I wasn't going to let him get away with that as the final word, so I let out another comment: "Les médias ont complètement censuré ce livre!" (But Eskaffit immediately started interrupting again.)

Afterwards, I went up to speak to some of the intervenants. Wells asked to see Hertoghe's book, which he wanted to check out. As for Junqua, he admitted it was news to him that the La Croix editor had been fired as a result of the book's publication.

So, all in all, a satisfying 10 minutes. (But hardly worth doing again, not at that distance. At least not without a couple of chums to have a drink with, afterwards.)

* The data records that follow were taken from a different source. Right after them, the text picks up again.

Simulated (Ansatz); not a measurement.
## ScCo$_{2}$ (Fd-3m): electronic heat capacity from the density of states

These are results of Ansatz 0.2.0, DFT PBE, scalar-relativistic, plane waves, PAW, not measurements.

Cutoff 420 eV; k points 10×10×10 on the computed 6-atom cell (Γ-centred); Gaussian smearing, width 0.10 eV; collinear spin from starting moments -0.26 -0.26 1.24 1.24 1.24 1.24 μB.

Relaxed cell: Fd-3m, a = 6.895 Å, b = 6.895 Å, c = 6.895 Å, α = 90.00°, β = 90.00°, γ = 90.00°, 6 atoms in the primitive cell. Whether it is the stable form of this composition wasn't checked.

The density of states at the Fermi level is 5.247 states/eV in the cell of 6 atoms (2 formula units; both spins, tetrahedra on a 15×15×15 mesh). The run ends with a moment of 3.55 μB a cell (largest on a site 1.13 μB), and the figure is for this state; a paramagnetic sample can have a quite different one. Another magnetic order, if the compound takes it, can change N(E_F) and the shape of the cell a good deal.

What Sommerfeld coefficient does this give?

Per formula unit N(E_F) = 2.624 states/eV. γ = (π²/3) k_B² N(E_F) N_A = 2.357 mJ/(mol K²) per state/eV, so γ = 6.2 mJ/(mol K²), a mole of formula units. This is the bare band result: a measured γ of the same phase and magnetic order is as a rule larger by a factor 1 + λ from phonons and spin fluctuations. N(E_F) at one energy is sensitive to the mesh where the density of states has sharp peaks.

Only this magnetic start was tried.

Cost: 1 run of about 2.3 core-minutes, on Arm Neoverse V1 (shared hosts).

P.S. This is my first post for ¡No Pasarán! Muchas gracias, amigos, for inviting me to participar.

Ha!

"Germany is no threat to terrorism!" writes David Kaspar.

We got that attitude...

sorry folks: we had to smoke a commenter who couldn't mind his manners. That was simply not tolerable. The revolution is aware that the forces of reaction are in our midst and it will act accordingly to stamp them out. Don't make us send H.R. here after you (see left). Therefore, let it be known that we reserve the right to ban discourteous posters immediately and without appeal (especially anyone caught using this juvenile term). This blog represents an unreasonably large portion of our spare time so it ain't here for you to piss on (or.. in better syntax: On for you to piss, it is not here.)

Sunday, March 21, 2004

El Justiciero

Time has come for decisions. Either Europe unifies to resist the engineers of the apocalypse, following Tony Blair. Or it poses as an opponent of the United States, following the pseudo-"camp of peace" led by Jacques Chirac, Vladimir Putin and the hesitating Gerhard Schroeder. The "viva la muerte" chanted by the Islamist legions vindicates Tony Blair. But the terror they spread, petrifying European citizens, threatens to lead to resignation after resignation. — My personal hero André Glucksmann in the Wall Street Journal. (Hat tip: Franco Alemán of Hispa Libertas — sitting in for Tim Blair — Alemán also blogs on recent revelations about what the Aznar government knew and when it revealed it).
Glucksmann also gave an interview to Le Figaro yesterday. "Sleeping soundly is the slogan of every cowardice," he hissed. Here is more:
[...]Are Europeans blind to this threat?
Opposite such a ferocious desire for annihilation, by what perversion of intelligence is one able to chastise not its henchmen or its agents but those who, in churchillian fashion, have from the very first day decried, identified and fought the destructive rage driving the international terrorist organizations? What visual dysfunction must one have to substitute the slogan "Aznar, Basta Ya! for "ETA y al-Qaeda, Basta ya!" and to exorcise a planetary threat by brandishing quaint signs adorned with the word "Paz" ?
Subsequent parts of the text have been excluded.